MONTREAL, Quebec, September 2, 2011 (LifeSiteNews.com) – A leftist endowment fund originally set up by members of the Canadian Catholic Organization for Development & Peace (D&P), the Canadian bishops’ official international development arm, has cut ties and ceased contributions to D&P over concerns that D&P’s mild concessions to Church hierarchy have too closely aligned them with the Vatican.
The Fonds Solidarité Sud, created in 2007 by two long-time D&P supporters and members from Quebec, says that until the scandal over D&P’s funding practices broke in 2009, D&P had acted as an independent, secular, and ecumenical organization despite its official ties with and support from the Catholic Church.

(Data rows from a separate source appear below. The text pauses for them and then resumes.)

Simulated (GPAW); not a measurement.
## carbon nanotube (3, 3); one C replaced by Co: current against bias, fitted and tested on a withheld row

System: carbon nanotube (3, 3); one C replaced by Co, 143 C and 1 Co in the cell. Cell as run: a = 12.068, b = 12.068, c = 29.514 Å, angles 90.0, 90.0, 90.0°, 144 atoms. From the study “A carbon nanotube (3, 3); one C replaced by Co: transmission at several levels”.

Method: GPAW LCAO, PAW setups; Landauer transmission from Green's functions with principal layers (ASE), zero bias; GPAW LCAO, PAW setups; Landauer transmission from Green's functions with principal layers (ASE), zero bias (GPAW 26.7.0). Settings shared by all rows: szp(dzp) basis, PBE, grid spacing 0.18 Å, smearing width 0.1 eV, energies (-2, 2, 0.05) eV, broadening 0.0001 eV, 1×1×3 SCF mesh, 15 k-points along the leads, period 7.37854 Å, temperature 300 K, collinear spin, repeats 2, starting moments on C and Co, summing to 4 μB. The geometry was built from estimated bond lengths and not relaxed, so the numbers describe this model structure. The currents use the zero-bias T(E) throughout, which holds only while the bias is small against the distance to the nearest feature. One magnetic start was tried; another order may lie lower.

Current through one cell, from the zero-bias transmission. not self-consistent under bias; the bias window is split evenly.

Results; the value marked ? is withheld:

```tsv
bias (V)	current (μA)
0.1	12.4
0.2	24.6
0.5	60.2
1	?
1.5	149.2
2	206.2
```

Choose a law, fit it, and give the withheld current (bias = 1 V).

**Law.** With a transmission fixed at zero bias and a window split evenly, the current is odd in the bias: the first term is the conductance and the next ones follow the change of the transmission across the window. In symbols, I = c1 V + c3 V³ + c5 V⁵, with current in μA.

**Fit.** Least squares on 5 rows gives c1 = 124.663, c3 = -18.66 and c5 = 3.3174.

But since then, they claim, D&P has “bowed to the tight control of the CCCB,” and has been subject to Vatican pressure for a strengthened Catholic identity and more explicit work in evangelization.
“After study and deliberation during the summer, we think unanimously at the Fund that D&P, in crisis since 2009, will need to prove its independence from the Church in the future (the Vatican and the Canadian Conference of Catholic Bishops, the CCCB), which will not happen tomorrow!” FSS writes in its most recent newsletter announcing the decision.
FSS says D&P’s new 2011-2016 program, which has yet to be published, more strongly emphasizes D&P’s commitment to the moral teachings of the Church. They also note that projects are increasingly subject to approval by the CCCB and perhaps even the partners’ local bishops.
The endowment fund was launched in September 2007 by Louis Favreau and Lucie Fréchette, professors at the Universite du Quebec en Outaouais, with the hope that it would be built up to the point where the annual interest could provide D&P a long-term source of financing.
According to a Fall 2007 D&P newsletter, the fund was already worth a million dollars in bequests and insurance policies when it launched.
“The beauty of an investment tool such as the Solidarité Sud endowment fund is that it can accommodate all sorts of donors and donation methods within the planned gifts department of DEVELOPMENT AND PEACE,” explains the D&P newsletter.
FSS says they are actively maintaining their solidarity with the “progressive movement” of D&P, but have cut ties with the organization itself principally because of three actions in 2011.
First, the cancellation of a talk by Fr. Luis Arriaga, then-head of Mexico’s Centre PRODH, in Ottawa in March, and the subsequent defunding of the group over its advocacy for the decriminalization of abortion. Reports indicate that the cancellation, ordered by Archbishop Terrence Prendergast of Ottawa, came after Fr. Arriaga refused to sign a pro-life statement on the basis that such a stand would be a “violation of basic human rights.”
In an e-mail to supporters reacting to Archbishop Prendergast’s decision, D&P executive director Michael Casey praised Fr. Arriaga’s “inspiring work,” and said Centre PRODH is “highly respected for its outstanding work in defending the lives of the most vulnerable in Mexican society.”
Second, FSS says a D&P partner in Sierra Leone was told to “keep quiet” about its relationship with a group working with child soldiers and female rape victims who had contracted HIV/AIDS. Third, they say D&P members have been required to stop publicly criticizing the international policy of Stephen Harper’s Conservative government at the request of two bishops.
D&P still lists FSS on the French planned giving page of their website, but also notes that a new “Development & Peace Endowment Fund” is coming soon.